(7 years, 12 months ago)
Commons ChamberI am pleased to follow the right hon. Member for Maldon (Mr Whittingdale). I was a little unkind to him earlier this evening, so I would like to make amends by saying that he spoke a lot of good sense on illegal downloads.
I would like to speak to amendments 25 and 26. I am chair of the all-party group on the National Union of Journalists, and the arrangements for the payment of the secretariat appear under my name in the Register of Members’ Financial Interests. The NUJ was extremely helpful in drawing this problem to my attention and drafting the amendments.
Part 5 of the Bill appears to put freedom of expression and journalistic rights under serious threat by criminalising onward unauthorised disclosure of information. Specifically, clauses 49 and 50 completely fail to recognise the role of journalists in providing information that is in the public interest; I think that is the point the hon. Member for Worthing West (Sir Peter Bottomley) was trying to make.
I think that clause 32, which comes earlier, should be mentioned, too, and I hope the Government will respond on them all—not just the two amendments, but all the way through that part.
The hon. Gentleman is right.
Under the Bill, publications made in the media that are in the public interest are not on the list of exceptional circumstances in which information to combat fraud against the public sector and related personal information can be disclosed. For example, if a whistleblower were to leak the records of a private company to a journalist without authorisation and the journalist ran a story based on this, both parties could receive criminal sentences. This is particularly pertinent to clause 50, which states that a person who discloses personal information not in one of the stipulated excluded situations will be committing an offence.

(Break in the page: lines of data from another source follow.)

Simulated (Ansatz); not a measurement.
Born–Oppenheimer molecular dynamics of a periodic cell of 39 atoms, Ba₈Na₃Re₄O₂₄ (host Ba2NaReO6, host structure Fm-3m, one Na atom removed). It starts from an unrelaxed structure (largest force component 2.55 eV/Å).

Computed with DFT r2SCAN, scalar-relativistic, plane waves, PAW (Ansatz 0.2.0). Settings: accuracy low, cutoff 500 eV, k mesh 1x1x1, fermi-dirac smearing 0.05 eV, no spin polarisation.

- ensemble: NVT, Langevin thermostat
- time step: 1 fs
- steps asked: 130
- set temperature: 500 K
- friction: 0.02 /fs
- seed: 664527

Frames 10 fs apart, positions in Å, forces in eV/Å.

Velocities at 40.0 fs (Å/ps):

This is quite technical and complex, so if the Minister cannot respond in this debate today, I would like him to write to me about the definition of the information covered and of the public sector here. Let me give an example to explain why. I was given information that Coutts—which is currently owned by the taxpayer; it is a subsidiarity of one of the banks we bought in 2008—was selling tax avoidance schemes in Switzerland. I spoke about that in the House, but if I had instead given the information to a journalist and it had been printed in a newspaper, it would appear that under these provisions the journalist or newspaper would be criminalised.
This cannot be the Government’s intention. I am sure the Government do not like leaks about Concentrix or about sustainability and transformation plans in the NHS, but I am equally sure the Government are not trying to clamp down on the effectiveness of the media in our country to such an extent that we cannot use these leaks about these sources.
I am glad that is not the Minister’s intent—I did not think that it was—but the Media Lawyers Association highlighted in its written evidence that it thought there was a problem. So if the Minister wants to avoid his colleagues in another place having to have this debate again in two months’ time, perhaps he could write to me with a full explanation of what he thinks is going on, because I think that there might be a problem with the Bill in this respect.
In very simple terms, the question is: where is the public interest defence for a journalist?
The hon. Gentleman puts it very well.
I point out that we have the Official Secrets Act and the libel laws and lots of protections; we do not need any tighter legal criminalisation on the statute book.